Re: [PATCH 3/5] [RFC] xfs: use percpu counters for CIL context counters

Dave Chinner <david@xxxxxxxxxxxxx> · Thu, 14 May 2020 07:52:41 +1000

On Wed, May 13, 2020 at 08:09:59AM -0400, Brian Foster wrote:
> On Wed, May 13, 2020 at 09:36:27AM +1000, Dave Chinner wrote:
> > On Tue, May 12, 2020 at 10:05:44AM -0400, Brian Foster wrote:
> > > Particularly as it relates to percpu functionality. Does
> > > the window scale with cpu count, for example? It might not matter either
> > 
> > Not really. We need a thundering herd to cause issues, and this
> > occurs after formatting an item so we won't get a huge thundering
> > herd even when lots of threads block on the xc_ctx_lock waiting for
> > a push to complete.
> > 
> 
> It would be nice to have some debug code somewhere that somehow or
> another asserts or warns if the CIL reservation exceeds some
> insane/unexpected heuristic based on the current size of the context. I
> don't know what that code or heuristic looks like (i.e. multiple factors
> of the ctx size?) so I'm obviously handwaving. Just something to think
> about if we can come up with a way to accomplish that opportunistically.

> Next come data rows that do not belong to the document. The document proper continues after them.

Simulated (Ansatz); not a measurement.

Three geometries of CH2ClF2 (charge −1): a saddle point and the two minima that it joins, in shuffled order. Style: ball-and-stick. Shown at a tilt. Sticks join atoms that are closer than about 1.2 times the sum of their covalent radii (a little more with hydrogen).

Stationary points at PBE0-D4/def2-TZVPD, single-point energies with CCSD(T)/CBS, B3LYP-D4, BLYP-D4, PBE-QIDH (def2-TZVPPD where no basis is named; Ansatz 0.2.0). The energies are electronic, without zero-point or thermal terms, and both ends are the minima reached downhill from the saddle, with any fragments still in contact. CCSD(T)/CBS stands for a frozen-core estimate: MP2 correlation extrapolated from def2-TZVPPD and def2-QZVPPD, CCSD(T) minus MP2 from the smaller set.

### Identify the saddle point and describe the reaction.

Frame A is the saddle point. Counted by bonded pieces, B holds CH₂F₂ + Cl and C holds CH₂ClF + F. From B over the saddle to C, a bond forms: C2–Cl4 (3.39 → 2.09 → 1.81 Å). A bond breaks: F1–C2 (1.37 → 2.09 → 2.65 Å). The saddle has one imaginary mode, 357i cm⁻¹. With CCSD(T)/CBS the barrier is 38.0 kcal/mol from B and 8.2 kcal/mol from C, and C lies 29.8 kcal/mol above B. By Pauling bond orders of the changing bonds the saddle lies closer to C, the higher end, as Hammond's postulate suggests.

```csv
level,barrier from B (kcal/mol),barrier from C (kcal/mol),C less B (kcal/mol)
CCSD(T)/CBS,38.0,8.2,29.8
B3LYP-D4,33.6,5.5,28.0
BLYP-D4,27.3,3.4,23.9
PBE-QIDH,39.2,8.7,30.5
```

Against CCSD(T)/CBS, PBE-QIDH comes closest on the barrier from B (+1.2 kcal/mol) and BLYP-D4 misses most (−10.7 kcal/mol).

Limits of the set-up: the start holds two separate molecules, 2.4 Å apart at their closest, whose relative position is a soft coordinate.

I don't think there is a reliable mechanism that can be used here.
At one end of the scale we have the valid case of a synchronous
inode modification on a log with a 256k stripe unit. So it's valid
to have a CIL reservation of ~550kB for a single item that consumes
~700 bytes of log space.

OTOH, we might be freeing extents on a massively fragmented file and
filesystem, so we're pushing 200kB+ transactions into the CIL for
every rolling transaction. On a filesystem with a 512 byte log
sector size and no LSU, the CIL reservations are dwarfed by the
actual metadata being logged...

I'd suggest that looking at the ungrant trace for the CIL ticket
once it has committed will tell us exactly how much the reservation
was over-estimated, as the unused portion of the reservation will be
returned to the reserve grant head at this point in time.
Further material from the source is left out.